Skip to content

nr-catalog-tools — Architectural Overview

What it Does

This package provides a stable, unified Python interface to three public NR binary-black-hole waveform catalogs — SXS (SpEC), RIT (LazEv), and MAYA/GT (MayaKranc) — serving three overlapping communities:

  • LIGO-Virgo-KAGRA analyses: PyCBC-compatible waveform time series and parameter dicts with consistent physical units and epoch conventions across all catalogs, for use in injection studies, template banks, and parameter estimation
  • Waveform modeling: frame-alignment tools (Wigner D-matrix rotation, f_lower extraction, surrogate mode rotation) for calibrating and validating EOB, phenomenological, and surrogate models against any NR catalog
  • Cross-catalog accuracy studies: noise-weighted mismatch minimization over SO(3) rotations, time/phase shifts, and BMS supertranslations to quantify intrinsic NR catalog errors

All three backends implement an identical interface so analysis code is catalog-agnostic.


Class Hierarchy

CatalogABC (catalog.py)               ← abstract base interface
  └── CatalogBase (catalog.py)        ← shared get()/get_parameters() with internal dict simulations registry
        ├── RITCatalog  (rit.py)       ← web-scraped .txt metadata; HDF5 / tar.gz data
        ├── SXSCatalog  (sxs.py)       ← delegates to new sxs.Simulations (Zenodo-backed)
        └── MayaCatalog (maya.py)      ← pickle metadata; HDF5 data via mayawaves

sxs.WaveformModes (ndarray subclass)
  └── WaveformModes (waveform.py)      ← adds physical unit scaling, frame rotation, matching

Key Design Decisions

  1. CatalogBase.get() is the central dispatch (catalog.md). It handles download-on-demand for RIT/MAYA, then calls WaveformModes.load_from_h5(). SXSCatalog overrides get() entirely because SXS data goes through sxs.load() / Zenodo, not local HDF5.
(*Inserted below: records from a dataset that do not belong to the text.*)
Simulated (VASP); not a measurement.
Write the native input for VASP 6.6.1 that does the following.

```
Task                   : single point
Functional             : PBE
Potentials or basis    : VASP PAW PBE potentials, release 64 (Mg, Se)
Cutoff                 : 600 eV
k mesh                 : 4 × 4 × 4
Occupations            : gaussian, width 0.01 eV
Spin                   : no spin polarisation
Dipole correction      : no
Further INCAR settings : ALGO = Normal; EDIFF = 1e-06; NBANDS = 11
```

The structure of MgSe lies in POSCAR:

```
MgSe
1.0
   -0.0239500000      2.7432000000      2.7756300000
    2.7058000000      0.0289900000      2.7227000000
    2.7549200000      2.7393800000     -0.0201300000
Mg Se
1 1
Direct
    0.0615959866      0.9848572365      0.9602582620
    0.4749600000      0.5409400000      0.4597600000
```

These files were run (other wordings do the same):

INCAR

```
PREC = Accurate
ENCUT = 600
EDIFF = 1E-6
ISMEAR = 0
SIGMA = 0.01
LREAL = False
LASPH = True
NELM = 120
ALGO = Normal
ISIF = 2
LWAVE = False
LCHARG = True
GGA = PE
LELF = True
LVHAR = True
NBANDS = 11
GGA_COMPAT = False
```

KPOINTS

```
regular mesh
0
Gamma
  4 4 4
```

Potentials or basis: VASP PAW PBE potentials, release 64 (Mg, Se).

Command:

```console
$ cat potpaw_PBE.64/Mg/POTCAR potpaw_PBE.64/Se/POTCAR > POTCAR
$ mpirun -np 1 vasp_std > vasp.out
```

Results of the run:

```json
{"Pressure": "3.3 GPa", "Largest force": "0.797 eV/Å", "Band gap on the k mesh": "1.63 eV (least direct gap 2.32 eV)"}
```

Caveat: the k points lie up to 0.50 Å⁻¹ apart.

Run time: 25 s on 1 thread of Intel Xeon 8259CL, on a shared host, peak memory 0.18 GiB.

  2. Lazy path resolution for SXS (sxs.md). All path columns are stub empty strings at catalog-load time. Resolving real paths for all ~2000 SXS simulations would require ~2000 sxs.load() calls. Actual file access is deferred to get().

  3. _filepath as per-instance attribute (waveform.md). Extracted from w_attributes before passing to the sxs.WaveformModes parent __new__, preventing class-level sharing where loading a second simulation would silently overwrite the first object's path.

  4. sxs memoryview → numpy wrapping (waveform.md). sxs.WaveformModes.data may return a memoryview (not a writable numpy array). All arithmetic wraps it with np.array(..., dtype=complex).

  5. delta_t dual convention (waveform.md). Values > 1/128 are dimensionless M units (NR native); ≤ 1/128 are physical seconds. The returned TimeSeries.delta_t is always in seconds.


Data Flows

RIT load path

RITCatalog.load()
  → RITCatalogHelper.read_metadata_df_from_disk()   # ~/.cache/RIT/metadata/metadata.csv
  → [scrape web if missing]
  → RITCatalog.get(sim_name)
  → RITCatalogHelper.download_waveform_data()        # ExtrapStrain_RIT-BBH-XXXX-nYYY.h5
  → WaveformModes.load_from_h5()
      reads amp_l{l}_m{m}/X,Y + phase_l{l}_m{m}/X,Y
      interpolates all modes onto common uniform grid
      returns complex (n_times, n_modes) array

SXS load path

SXSCatalog.load()
  → sxs.load("simulations", download=None)
  → SXSCatalog.get(sim_name)
  → sxs.load(sim_name, extrapolation="N{n}", auto_supersede=True) # Zenodo-backed
  → sim_obj.strain                                   # sxs.WaveformModes
  → WaveformModes(raw_obj.data, raw_obj.time, ...)  # thin wrapper

MAYA load path

MayaCatalog.load()
  → download MAYAmetadata.pkl → catalog.zip          # ~/.cache/MAYA/
  → parse pickle → DataFrame → simulations dict
  → MayaCatalog.get(sim_name)
  → download GT{ID}.h5
  → WaveformModes.load_from_h5()

WaveformModes Core Methods

Method What it does
load_from_h5() HDF5 → complex (n_times, n_modes); interpolates amp+phase onto uniform grid
load_from_targz() ASCII .asc/.dat/.txt in tar.gz → same output
get_mode(l, m, M, D, dt) Single mode in physical units; epoch set at (2,2) peak
f_lower_at_1Msun(t) Instantaneous GW freq (Hz @ 1 M☉) from (2,2); divide by M for physical
get_td_waveform(M, D, iota, phi, dt) Sky-averaged h₊+ih× summed over all modes
trim_to_relaxation_time(M) (2,2) mode starting at relaxation epoch
rotated(R) Wigner D-matrix rotation of all modes (inherited + overridden)
match_sphere_averaged(other, psd, f_lower) Mismatch minimized over t_c, φ_c, R∈SO(3) via differential evolution
match_sphere_averaged_bms_maximized(...) Same + BMS supertranslation optimization via spin-weighted Gaunt coefficients (scri)

Metadata Normalization (metadata.md)

Catalog-specific keys are normalized to PyCBC-compatible output in get_source_parameters_from_metadata():

catalog_type value Input keys Output keys
"RIT" relaxed-chi1x/y/z, freq-start-22 spin1x/y/z, f_lower
"MAYA" a1x/y/z, omega_orbital spin1x/y/z, f_lower
"SXS" reference_dimensionless_spin1/2, reference_orbital_frequency spin1x/y/z, f_lower

RIT keys: raw metadata text files use hyphens (relaxed-chi1z); the internal scraper retains them, and they are accessed directly using hyphens.